Why it's so difficult for the US to offer a full apology
| WASHINGTON
To many Americans watching from their living rooms, the US-China word war sounds disconcertingly like a sandbox spat between schoolchildren.
"Apologize."
"Won't do it."
"Will too."
"Won't."
Yet behind a seemingly puerile clash driven by big power egos and the imperative of "saving face," the United States has important legal and strategic reasons for refusing to offer a full apology.
Legally, a full apology would be tantamount to Washington accepting culpability for the April 1 collision between a US spy plane and Chinese fighter jet, whereas US officials assert the US Navy crew did nothing wrong.
"To apologize is an admission of guilt, and we are not guilty," says James Lilley, who served as ambassador to China under the first Bush administration.
Such an admission of fault, in turn, would legitimize demands from Beijing that Washington provide compensation for the lost Chinese fighter jet and pilot. It would also allow China to argue that it has a right to keep the US Navy EP-3 surveillance plane as "found property," experts say.
Strategically, a US apology would strengthen China's hand in pressing Washington to stop its reconnaissance flights in the South China Sea and other border areas. "It would undercut the rationale for continuing the surveillance flights that take place in international waters," says Bruce Dickson, an Asia expert at George Washington University. "It would be hard for us to refuse Chinese demands to stop the flights."
Politically, too, a US apology would have implications for the Bush administration's relations with Beijing that go beyond what most Americans think of as a simple, "We're sorry." "The Chinese make a big deal out of apologies," says Doug Paal, president of the Asia Pacific Policy Center here and a leading Republican China-watcher. "Forcing people to apologize in China is a big part of winning, of overcoming your adversaries."

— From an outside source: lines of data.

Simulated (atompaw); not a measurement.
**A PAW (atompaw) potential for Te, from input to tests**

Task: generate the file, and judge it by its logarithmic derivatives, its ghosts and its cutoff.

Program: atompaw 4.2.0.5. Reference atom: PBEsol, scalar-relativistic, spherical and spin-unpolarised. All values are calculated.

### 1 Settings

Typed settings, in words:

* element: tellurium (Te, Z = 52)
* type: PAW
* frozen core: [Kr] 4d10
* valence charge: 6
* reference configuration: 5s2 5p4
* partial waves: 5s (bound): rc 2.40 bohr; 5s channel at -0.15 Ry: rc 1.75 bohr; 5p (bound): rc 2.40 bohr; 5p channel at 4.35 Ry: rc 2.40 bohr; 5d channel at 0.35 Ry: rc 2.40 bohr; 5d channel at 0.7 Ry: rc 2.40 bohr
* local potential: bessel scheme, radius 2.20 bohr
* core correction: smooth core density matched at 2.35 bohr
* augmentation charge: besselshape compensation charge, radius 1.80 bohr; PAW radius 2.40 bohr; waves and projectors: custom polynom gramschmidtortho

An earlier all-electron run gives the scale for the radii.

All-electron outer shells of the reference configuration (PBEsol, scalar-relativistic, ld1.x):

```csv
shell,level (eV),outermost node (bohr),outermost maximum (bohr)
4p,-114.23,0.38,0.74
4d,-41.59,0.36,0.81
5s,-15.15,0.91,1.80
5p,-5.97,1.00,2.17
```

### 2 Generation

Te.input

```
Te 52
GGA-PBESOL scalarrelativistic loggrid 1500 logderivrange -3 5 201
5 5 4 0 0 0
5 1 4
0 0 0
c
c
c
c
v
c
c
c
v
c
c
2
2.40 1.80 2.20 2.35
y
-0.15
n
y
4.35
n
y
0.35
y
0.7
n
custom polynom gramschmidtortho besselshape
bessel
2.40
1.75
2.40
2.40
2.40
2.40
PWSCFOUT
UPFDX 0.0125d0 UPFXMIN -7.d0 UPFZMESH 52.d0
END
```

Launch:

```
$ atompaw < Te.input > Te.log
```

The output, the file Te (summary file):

As such, an apology would imply a political victory by Beijing in its first test of the newly installed Bush government, perhaps setting the tone for the next four years.
Culturally, there is also a sense of kow-towing submission that accompanies apologies in China. "You are asking both forgiveness and lenience of the person you apologize to, and to the United States, that is inappropriate," Mr. Dickson says.
Yet despite Washington's refusals, China's leaders are adamant in insisting upon an apology, both to quench feelings of victimization among China's people, and to satisfy hard-liners within the Communist Party and military who oppose close US-China ties.
China's leaders are also still smarting from 1993, when the US refused to apologize after it stopped the Chinese vessel Yin He and searched it for poison gas but found nothing. The upshot could be a longer standoff than anyone initially predicted.
China, accustomed to working in its own, slow fashion, has miscalculated the growing public outrage in America and the urgency with which United States wants its 24 crew members released.
Indeed, some experts believe that the Chinese early demand for an apology was itself the product of a major miscalculation, with Chinese leader Jiang Zemin receiving distorted information about how the collision occurred from the Chinese military.
"This suggests a cover up by the military," Mr. Lilley says.
The best way out of the impasse would be to "seek truth from facts," says Lilley, citing a favorite saying of the late Chinese leader Deng Xiaoping, by authorizing a joint US-China military commission to investigate and report on the collision.